COALESCE(NULLIF(plan, 'free'), 'unclassified') runs a two-step rewrite in one expression: the inner NULLIF turns the sentinel 'free' into NULL, then the outer COALESCE turns that NULL into the display label 'unclassified'. Every other plan name passes through both functions unchanged.

Clause by clause

  • SELECT name, COALESCE(NULLIF(plan, 'free'), 'unclassified') AS display_plan returns each user's name and their display plan label. The expression nests from the inside out: NULLIF checks if plan equals 'free' and rewrites it to NULL when it does; COALESCE then receives that potentially-NULL value and substitutes 'unclassified' when it sees NULL. For a user on 'pro', NULLIF returns 'pro' untouched and COALESCE returns 'pro' untouched.
  • FROM users reads every user. Free-plan users stay in the result; they are the reason the round-trip exists.

Why this and not a plain COALESCE(plan, 'unclassified')
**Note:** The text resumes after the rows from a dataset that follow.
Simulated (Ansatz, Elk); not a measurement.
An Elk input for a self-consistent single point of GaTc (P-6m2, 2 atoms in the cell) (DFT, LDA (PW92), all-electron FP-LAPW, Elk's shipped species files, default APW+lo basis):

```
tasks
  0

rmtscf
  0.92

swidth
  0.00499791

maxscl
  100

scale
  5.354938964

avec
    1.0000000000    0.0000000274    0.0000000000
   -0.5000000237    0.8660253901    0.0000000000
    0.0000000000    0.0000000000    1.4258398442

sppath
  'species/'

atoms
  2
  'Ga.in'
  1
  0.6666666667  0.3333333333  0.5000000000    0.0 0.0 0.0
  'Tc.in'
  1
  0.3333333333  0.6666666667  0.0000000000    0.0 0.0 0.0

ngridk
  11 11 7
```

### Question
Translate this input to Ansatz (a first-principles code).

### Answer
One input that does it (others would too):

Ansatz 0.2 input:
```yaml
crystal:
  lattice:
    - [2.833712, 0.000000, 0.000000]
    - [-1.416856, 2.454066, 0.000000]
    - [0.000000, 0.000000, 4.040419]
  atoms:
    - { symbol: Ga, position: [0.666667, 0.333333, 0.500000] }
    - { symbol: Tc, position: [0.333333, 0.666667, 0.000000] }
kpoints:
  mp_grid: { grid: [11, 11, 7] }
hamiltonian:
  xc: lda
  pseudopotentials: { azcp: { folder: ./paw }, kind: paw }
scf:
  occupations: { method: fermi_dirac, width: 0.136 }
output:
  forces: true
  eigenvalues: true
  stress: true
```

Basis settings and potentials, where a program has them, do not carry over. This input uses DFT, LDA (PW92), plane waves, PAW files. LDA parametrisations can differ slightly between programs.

The plain COALESCE only fires when its first argument is NULL. Here, 'free' is a recorded string, not NULL, so a plain COALESCE would leave it in place and the admin console would still display 'free'. The work is to first convert the sentinel into NULL, which is exactly what NULLIF exists for, and only then run the NULL substitution. The two functions are directional opposites that compose cleanly when a stored sentinel needs to become a display value.

You practiced COALESCE(NULLIF(...)) — rewrite a sentinel to missing in the inner step, then rewrite that missing to a display value in the outer step, in one expression.